Search & Ranking Systems • Ranking Algorithms (TF-IDF, BM25)Hard⏱️ ~3 min
BM25 Implementation: Inverted Index and Dynamic Pruning at Scale
Building a production BM25 system starts with the inverted index: a dictionary mapping terms to postings lists, where each posting contains document ID and term frequency, optionally with positions for phrase queries. For 100 million documents averaging 200 tokens each, you have roughly 20 billion term occurrences. Without positions, integer compression (variable byte or block based schemes like PForDelta) compresses postings to 1 to 3 bytes per occurrence, yielding 20 to 60 GB per shard. With positions for phrase support, expect 3 to 10 bytes per occurrence, reaching 60 to 200 GB. This fits comfortably in RAM on modern servers (256 to 512 GB), enabling sub 10ms retrieval.

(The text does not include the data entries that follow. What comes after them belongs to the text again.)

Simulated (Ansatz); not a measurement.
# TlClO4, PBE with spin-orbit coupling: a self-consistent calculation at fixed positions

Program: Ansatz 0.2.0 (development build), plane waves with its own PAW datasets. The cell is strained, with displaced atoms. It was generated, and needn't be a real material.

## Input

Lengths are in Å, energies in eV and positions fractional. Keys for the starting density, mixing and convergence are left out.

Dynamic pruning is essential for low latency. Weak AND (WAND) maintains a threshold score (initially the kth highest score seen so far) and for each query term, tracks an upper bound on the maximum contribution any remaining document can make from that term. During traversal, if the sum of upper bounds for all remaining terms cannot beat the threshold, you skip entire postings segments. Block Max WAND extends this by precomputing per block (typically 128 to 256 documents) the maximum term frequency and storing it alongside the block pointer. This allows skipping not just terms but entire blocks, reducing the number of score evaluations from millions to thousands.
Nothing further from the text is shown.